ISIS pushes through gap in Iraqi army frontline
The dawn attacks on Tal Kusaiba comes as France’s defense chief described on Thursday ISIS as retreating
ISIS militants pushed through a gap in the Iraqi army frontline on Thursday to capture a northern village, local sources said, demonstrating the group’s continued reach after a major defeat in the west, Reuters reported.
The development took place as France’s defense chief described on Thursday the group as retreating and that French warplanes targeted a communications center of the militant group near the Iraqi city of Mosul as part of a string of airstrikes this week.
The dawn attacks on Tal Kusaiba, around 35 km (20 miles) east of Tikrit, killed the police station chief and five Shiite militia fighters, police and tribal sources in nearby Alam said.

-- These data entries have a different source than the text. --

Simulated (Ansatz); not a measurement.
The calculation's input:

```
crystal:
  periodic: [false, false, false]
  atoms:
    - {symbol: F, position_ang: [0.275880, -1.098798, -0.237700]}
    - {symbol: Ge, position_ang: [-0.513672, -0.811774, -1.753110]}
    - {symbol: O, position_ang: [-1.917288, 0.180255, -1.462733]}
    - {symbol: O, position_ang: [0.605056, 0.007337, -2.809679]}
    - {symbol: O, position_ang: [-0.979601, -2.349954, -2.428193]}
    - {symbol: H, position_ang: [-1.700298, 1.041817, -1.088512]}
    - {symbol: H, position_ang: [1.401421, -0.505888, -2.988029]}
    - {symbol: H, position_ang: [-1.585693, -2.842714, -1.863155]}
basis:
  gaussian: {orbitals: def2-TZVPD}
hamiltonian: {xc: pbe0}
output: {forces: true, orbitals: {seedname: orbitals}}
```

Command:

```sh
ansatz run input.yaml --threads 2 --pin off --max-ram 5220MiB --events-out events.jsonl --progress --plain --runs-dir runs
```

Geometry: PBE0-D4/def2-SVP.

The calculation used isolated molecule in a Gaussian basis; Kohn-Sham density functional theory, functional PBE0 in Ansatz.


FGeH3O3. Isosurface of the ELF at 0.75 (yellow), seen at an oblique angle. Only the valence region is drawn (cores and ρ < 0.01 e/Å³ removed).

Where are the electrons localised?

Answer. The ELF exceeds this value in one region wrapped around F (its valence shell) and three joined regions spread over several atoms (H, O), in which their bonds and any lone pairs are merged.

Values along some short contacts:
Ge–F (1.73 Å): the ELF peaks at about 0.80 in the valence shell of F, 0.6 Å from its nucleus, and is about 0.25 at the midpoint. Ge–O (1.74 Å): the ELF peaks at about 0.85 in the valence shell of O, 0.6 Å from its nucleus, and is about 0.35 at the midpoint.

Pro-government forces have been pushing north along the Tigris River for nearly a year, retaking Tikrit from ISIS fighters in April and then driving them out of Baiji, 40 km (25 miles) further north, in October. They hope to maintain the momentum and continue north to recapture ISIS stronghold of Mosul.
Security forces’ control over territory outside major population centers can be more difficult to maintain. An attack this far south highlights the group’s continued reach, especially in rural areas, even after the government claimed victory last month in the western city of Ramadi.
“Daesh exploited a weak spot in the Himrin (mountain) area that is not under control of the (Iraqi) forces and attacked Kusaiba village with 10 vehicles, including Humvees,” said Laith Hameed, a senior official in Alam, using an acronym for ISIS.
The insurgents seized the police station and other government buildings, he added.
Iraq’s military began conducting air strikes against ISIS positions in the village, while security forces were regrouping in Alam to mount a counterattack, the sources said.
The militants, who seized swaths of northern and western Iraq in 2014, claimed suicide attacks on Monday in Baghdad and Diyala that killed more than 40 people, which officials described as a response to their losses in Ramadi.
France says ISIS retreating
Members of the U.S.-led coalition fighting ISIS will meet in Paris next week to reinforce efforts against the group, France’s defence minister said on Thursday, adding that the militants were clearly retreating in Iraq.
France was the first country to join U.S.-led air strikes in Iraq. Since the Paris attacks by ISIS in November, it has stepped up its aerial bombing campaign of the group, including in Syria, contributing about 20 percent of coalition strikes.
“We struck last night in Mosul on a Daesh telecommunications center, a propaganda center. What we can say today is that Daesh is retreating in Iraq,” Jean-Yves Le Drian said on BFM TV, referring to the Arabic acronym for ISIS.
The minister said he would host his U.S., British and German counterparts in Paris next week to refine strategy and discuss tactics.
“We’ll see how we can intensify our efforts in Iraq and Syria,” he said, adding that ISIS was on the back foot in Iraq and that French jets had struck seven times since Monday.
He said that at some point the Iraqi army and Kurdish Peshmerga forces supported by the coalition would need to launch the battle for Mosul, the largest city held by ISIS in Iraq.
“It’s very complicated. We will have to ensure the Iraqi and Kurdish forces are sufficiently battle-hardened to lead this battle,” Le Drian said.
French officials have this week been critical of Russian strikes in Syria with Foreign Minister Laurent Fabius saying Moscow had to immediately stop bombing civilians, something that was hindering efforts to hold peace talks later this month.
“If the principle Russian objective is to fight ISIS, then they must first hit ISIS. At the moment that is not the case, and there is a very strong tendency for it to strike rebels, the moderate opposition fighting (Syrian President) Bashar al-Assad,” he said.